LCC: How – if at all – do you think your approach to music has been affected by the fact that you’ve only been writing songs for about six years? Has it perhaps allowed you to grow organically, or made you more immune to cliches than, say, someone who’s been immersed in music since day one?

MH: Growing up, I was a lyric memorizer. I could listen to a song a few times and know all the words, and I would always pay attention to meaning. At some point in my early teens, I started to pay attention to the difference between a line being animated because the singer was great, and a line being animated because a line was great. In a way, that was songwriting study. When I discovered Leonard Cohen’s lyrics, they became my touchstone. Musically, I think my philosophy was more like, go with what you hear, and get the skills later. For example, when I started songwriting, I would hear a melody in my head, figure out the chords on the piano, and then learn them on the guitar. It might take 10 months before I could play the song live, but determination and will go a long way. I don’t know if my newness protects me from cliche. I think in a way, it’s because I’m just willing to use the skills that I have and not feel limited by my limitations. I’m still learning a lot about music every day.

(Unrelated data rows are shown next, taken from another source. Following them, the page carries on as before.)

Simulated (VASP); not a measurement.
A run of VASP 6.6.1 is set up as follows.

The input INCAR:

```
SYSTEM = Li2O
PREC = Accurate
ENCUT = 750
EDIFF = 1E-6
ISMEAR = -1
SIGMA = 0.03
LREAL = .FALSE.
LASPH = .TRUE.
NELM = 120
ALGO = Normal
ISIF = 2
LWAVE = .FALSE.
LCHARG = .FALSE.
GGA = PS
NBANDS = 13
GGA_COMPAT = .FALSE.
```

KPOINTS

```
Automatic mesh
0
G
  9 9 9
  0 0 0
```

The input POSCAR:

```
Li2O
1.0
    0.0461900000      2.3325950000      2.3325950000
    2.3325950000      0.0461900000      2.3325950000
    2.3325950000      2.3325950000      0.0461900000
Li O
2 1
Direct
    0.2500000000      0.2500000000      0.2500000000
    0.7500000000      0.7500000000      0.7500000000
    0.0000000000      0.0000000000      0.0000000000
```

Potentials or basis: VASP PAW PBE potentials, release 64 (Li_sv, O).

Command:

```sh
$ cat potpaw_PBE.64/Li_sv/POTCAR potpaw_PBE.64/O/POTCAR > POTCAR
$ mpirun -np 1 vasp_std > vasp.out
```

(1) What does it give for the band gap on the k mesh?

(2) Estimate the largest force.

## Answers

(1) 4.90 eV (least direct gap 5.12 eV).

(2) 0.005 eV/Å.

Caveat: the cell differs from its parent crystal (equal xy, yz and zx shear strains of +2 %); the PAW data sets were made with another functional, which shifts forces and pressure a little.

LCC: What were you doing artistically before you started playing music?

MH: Singing in the shower! Or singing while walking down the street… Just singing all the time. Actually I wasnt doing much creatively till I decided to finally take music seriously. Music was always the thing that called to me.

LCC: Was there a “eureka” moment where you decided you would do music, or was it a slower awakening?

LCC: There was indeed a eureka moment when I knew I could really be a musician. It was April of 2007, and I had been singing in San Francisco for about two years, with mostly friends and friends of friends coming to my shows. That month, I had a performance scheduled at the Red Poppy Art House and much to my surprise, there was a line around the block and I only knew a couple of people in the audience. I thought to myself, “Who are these people and how do they know about this show!” At that moment, I knew I could really do this.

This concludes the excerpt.